In her years at Manzanar, although Jeanne knew her family hadn’t done anything wrong, she never truly questioned why the government put them there. The girl’s remark is a moment of “illumination” on this question, and the start of Jeanne’s pervasive feelings of shame.
It’s not until Jeanne returns to Long Beach and goes to school with students who don’t accept her that she begins to understand the feelings of shame with which Mama and Papa have always struggled.
From that day on, Jeanne frequently wants to be invisible. She feels that if people notice her, they will only see her Asian face and consider her part of a faceless bloc of Japanese, rather than as an individual. Jeanne notes that internment is only possible when people “stop seeing individuals”; in fact, she’s inherited the inability to see herself as one from the very people who put her family in Manzanar and can’t believe she speaks English.
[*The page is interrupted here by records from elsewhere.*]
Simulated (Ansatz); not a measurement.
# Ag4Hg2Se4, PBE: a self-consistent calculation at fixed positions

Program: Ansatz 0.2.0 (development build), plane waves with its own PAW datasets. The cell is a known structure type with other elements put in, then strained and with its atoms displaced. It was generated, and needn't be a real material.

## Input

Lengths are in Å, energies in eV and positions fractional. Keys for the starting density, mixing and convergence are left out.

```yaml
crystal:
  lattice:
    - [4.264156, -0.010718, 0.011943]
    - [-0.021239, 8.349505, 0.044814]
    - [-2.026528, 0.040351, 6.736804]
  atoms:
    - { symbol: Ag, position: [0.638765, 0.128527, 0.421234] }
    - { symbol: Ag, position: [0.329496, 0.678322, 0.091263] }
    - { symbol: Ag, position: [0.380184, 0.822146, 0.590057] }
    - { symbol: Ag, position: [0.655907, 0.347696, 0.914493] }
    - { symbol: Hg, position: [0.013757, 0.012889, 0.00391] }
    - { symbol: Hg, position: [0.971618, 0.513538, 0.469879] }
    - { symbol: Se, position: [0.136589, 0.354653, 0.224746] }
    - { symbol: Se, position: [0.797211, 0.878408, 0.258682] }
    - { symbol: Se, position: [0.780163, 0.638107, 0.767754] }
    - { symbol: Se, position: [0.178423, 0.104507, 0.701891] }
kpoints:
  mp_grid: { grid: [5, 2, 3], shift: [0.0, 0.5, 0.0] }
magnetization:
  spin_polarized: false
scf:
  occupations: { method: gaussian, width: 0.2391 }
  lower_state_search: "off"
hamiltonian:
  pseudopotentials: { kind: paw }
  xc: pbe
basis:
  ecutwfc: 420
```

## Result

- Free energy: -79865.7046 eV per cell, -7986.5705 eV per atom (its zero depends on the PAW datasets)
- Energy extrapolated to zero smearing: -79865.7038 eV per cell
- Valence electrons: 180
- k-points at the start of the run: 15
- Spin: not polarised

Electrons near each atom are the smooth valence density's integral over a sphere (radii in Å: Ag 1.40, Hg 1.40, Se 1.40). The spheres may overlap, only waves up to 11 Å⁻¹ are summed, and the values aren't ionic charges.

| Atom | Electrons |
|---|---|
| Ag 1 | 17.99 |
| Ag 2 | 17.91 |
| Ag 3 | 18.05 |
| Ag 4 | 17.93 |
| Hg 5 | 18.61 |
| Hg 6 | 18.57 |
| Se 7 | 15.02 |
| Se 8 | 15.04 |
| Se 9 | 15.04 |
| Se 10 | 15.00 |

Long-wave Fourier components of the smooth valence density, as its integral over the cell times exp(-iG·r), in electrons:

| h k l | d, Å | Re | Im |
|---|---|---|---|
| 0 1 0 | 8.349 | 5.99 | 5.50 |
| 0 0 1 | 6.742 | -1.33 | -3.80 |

It’s depressing to be considered as a member of a faceless group, rather than on her own individual merits. However, at some points it’s also comforting—if people don’t notice Jeanne they can’t overtly attack or humiliate her.
However, another part of Jeanne wants to “prove” that she belongs in America, just as Woody proved his patriotism by joining the army. For the rest of her schooldays, these two impulses are constantly at war within her.
The twin impulses to be unnoticeable and notable are part of many coming-of-age experiences; however, in Jeanne’s case both these possibilities are complicated by the discrimination she experiences.
Soon, Jeanne learns that she’s accepted in certain areas of school life—she’s expected to be a good student and athlete and allowed to join clubs like the yearbook and newspaper. Things outside school are trickier—some girls’ parents won’t allow them to invite her over, which makes it hard for her to cultivate friends. When things like this happen, Jeanne feels guilty and ashamed as if she is “imposing a burden” on her friends.
It’s especially important that Jeanne herself feels guilty when people discriminate against her. This shows that she’s come to see internment as her own fault and to be ashamed of it, when the opposite is true. She also considers the burden of social acceptance to be hers alone, rather than expecting tolerance and open-mindedness from others.
Jeanne excels at school and extracurriculars, but she’s still not satisfied and doesn’t feel that she belongs. She decides she wants to joint the Girl Scouts. By now, she’s become friends with the girl who was surprised to hear her speak English—Radine also lives in Cabrillo Homes, and they often walk to school together. When Jeanne asks if she can join Radine’s Girl Scout troop, Radine seems uneasy but promises to ask her mother, the troop leader. The next day, she politely tells Jeanne that she can’t join. Jeanne too responds politely, saying that she understands.
Jeanne’s quick friendship with Radine shows how racial prejudice can fade after meaningful contact between members of different groups. However, Radine’s mother’s intransigence is a reminder that prejudice against Asian Americans far outlasts the war and the official “tests” of their loyalty.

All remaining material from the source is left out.